Yesterday another editor and I were driving back to Chicago from a heartening weekend in the Twin Cities. We are two women holding varying degrees of privilege, depending on the situation. We checked into an airbnb, met hosts who were happy to see us. We went to a neighborhood with the trappings of community very familiar to us—socially-conscious hummus, free range chocolate, happy hour craft beards, sincere, genderqueer customer service. A volunteer-run bookstore opened its doors and let us read words and sing songs. We wandered the city, propped up by the so-called sharing economy, and it’s not an overstatement to say we were thoroughly welcomed everywhere we went. We didn’t talk about it, but I’m sure she’d agree that we both took for granted that we wouldn’t be seen as suspicious by anyone wearing a badge and carrying a gun. I drive a car whose parts and paper are up-to-date. We both work a variety of gigs that we call “hustles,” and though we’re busy, most tasks can be done from the comfort of our laptops.
We’ve each of us been seen as “brave” by people in our lives. The overuse of this word would be laughable if it wasn’t offensive. She’s been a refugee, I grew up working class. We’ve moved through and across borders called states on our own at different points, and have not always been welcome in all places. But we moved because we could, because we were looking for the world, for possibilities. Yes, there was some courage required, as well as naivete, hope, and luck. And of course, there was privilege.
If privilege and courage were congruous, I might believe in that world I was searching for more than I do today.
What I believe in now is that I’ll likely never be punished for my crimes. I have shoplifted and driven around with expired license plates. I have been pulled over for speeding. It never occurred to me that I’d be tased or shot or arrested.
There’s courage in living another day when your fines are accruing on a car in the impound lot, when the collection notices pile up in your mailbox, when you’re waiting to get on the visitation list at the prison so you can see your brother’s face, when you’re wondering when your case worker is going to get you into the supportive housing you applied for months ago, when your unemployment check is going to run out any day, when you’re worried about affiliations assumed when you wear certain colors. A few of these have been my hardships; most haven’t.

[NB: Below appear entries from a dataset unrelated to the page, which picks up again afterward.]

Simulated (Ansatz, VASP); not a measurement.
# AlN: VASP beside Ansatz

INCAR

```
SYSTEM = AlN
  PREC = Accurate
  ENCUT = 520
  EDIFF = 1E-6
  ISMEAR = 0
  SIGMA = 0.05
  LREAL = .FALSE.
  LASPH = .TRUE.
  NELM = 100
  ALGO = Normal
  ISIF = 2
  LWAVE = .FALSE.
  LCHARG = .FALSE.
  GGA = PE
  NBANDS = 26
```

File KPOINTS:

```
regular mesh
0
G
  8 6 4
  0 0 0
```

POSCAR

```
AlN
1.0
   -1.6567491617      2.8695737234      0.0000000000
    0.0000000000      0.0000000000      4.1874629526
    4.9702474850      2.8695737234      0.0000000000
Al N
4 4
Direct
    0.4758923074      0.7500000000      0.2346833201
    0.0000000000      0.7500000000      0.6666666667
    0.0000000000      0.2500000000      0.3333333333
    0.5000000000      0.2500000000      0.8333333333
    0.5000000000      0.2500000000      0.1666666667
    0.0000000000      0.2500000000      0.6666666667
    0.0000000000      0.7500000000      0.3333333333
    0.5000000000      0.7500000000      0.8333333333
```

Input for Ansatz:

Alton Sterling sold CDs in a parking lot. Philando Castile had a broken tail light. I know few details about the series of life situations that led them to experience their last moments on earth as crimes punishable by murder. I do know, because I have been made to know, which means I have made the choice as a white person to pay attention, that to be born black in this country’s racial caste system of white supremacy is to be made to fight and fear for your life.
A person with a badge and gun has the privilege of knowing they can expect compliance from people who do not possess these objects. Compliance by murder is cowardice. Privilege—its excesses, its scarcity—begets different standards and requirements for bravery. I welcome the day when those tasked to serve and protect summon the courage to do exactly that. Until then, I dwell in possibility.